A two-stage ensemble Kalman filter based on multiscale model reduction for inverse problems in time fractional diffusion-wave equations

TL;DR

This paper introduces a two-stage ensemble Kalman filter that combines multiscale model reduction techniques to efficiently solve Bayesian inverse problems in time fractional diffusion-wave equations, improving accuracy and computational speed.

Contribution

The paper proposes a novel two-stage EnKF framework integrating GMsFEM and sparse gPC for enhanced efficiency and accuracy in Bayesian inverse problems involving fractional diffusion-wave models.

Findings

Two-stage EnKF outperforms standard EnKF in estimation accuracy.

Significant reduction in computational cost achieved.

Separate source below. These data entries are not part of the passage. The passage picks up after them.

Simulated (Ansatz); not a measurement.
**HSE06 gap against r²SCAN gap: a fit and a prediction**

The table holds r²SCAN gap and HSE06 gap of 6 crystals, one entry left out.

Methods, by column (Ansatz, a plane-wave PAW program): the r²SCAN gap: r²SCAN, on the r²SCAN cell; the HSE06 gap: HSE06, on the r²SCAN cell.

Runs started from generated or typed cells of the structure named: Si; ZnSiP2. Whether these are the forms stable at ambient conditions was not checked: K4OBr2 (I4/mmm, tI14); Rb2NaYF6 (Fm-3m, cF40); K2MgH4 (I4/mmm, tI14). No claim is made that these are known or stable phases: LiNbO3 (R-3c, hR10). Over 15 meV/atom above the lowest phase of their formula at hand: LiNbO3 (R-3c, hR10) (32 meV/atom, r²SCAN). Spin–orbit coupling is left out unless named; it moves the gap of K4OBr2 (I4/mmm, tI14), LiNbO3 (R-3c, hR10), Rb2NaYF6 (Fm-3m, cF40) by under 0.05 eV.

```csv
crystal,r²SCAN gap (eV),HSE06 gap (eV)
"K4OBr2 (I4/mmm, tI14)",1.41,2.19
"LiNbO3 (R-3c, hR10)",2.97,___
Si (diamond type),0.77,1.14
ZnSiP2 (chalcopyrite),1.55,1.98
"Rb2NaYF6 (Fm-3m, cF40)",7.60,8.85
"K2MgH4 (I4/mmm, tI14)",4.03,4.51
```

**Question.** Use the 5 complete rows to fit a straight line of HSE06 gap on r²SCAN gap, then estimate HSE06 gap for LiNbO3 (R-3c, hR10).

Method effectively handles non-Gaussian and hierarchical models.

Abstract

Ensemble Kalman filter (EnKF) has been widely used in state estimation and parameter estimation for the dynamic system where observational data is obtained sequentially in time. To reduce uncertainty and accelerate posterior inference, a two-stage ensemble Kalman filter is presented to improve the sequential analysis of EnKF. It is known that the final posterior ensemble may be concentrated in a small portion of the entire support of the initial prior ensemble. It will be much more efficient if we first build a new prior by some partial observations, and construct a surrogate only over the significant region of the new prior. To this end, we construct a very coarse model using generalized multiscale finite element method (GMsFEM) and generate a new prior ensemble in the first stage. GMsFEM provides a set of hierarchical multiscale basis functions supported in coarse blocks. This gives flexibility and adaptivity to choosing degree of freedoms to construct a reduce model. In the second stage, we build an initial surrogate model based on the new prior by using GMsFEM and sparse generalized polynomial chaos (gPC)-based stochastic collocation methods. To improve the initial surrogate model, we dynamically update the surrogate model, which is adapted to the sequential availability of data and the updated analysis. The two-stage EnKF can achieve a better estimation than standard EnKF, and significantly improve the efficiency to update the ensemble analysis (posterior exploration). To enhance the applicability and flexibility in Bayesian inverse problems, we extend the two-stage EnKF to non-Gaussian models and hierarchical models. In the paper, we focus on the time fractional diffusion-wave models in porous media and investigate their Bayesian inverse problems using the proposed two-stage EnKF.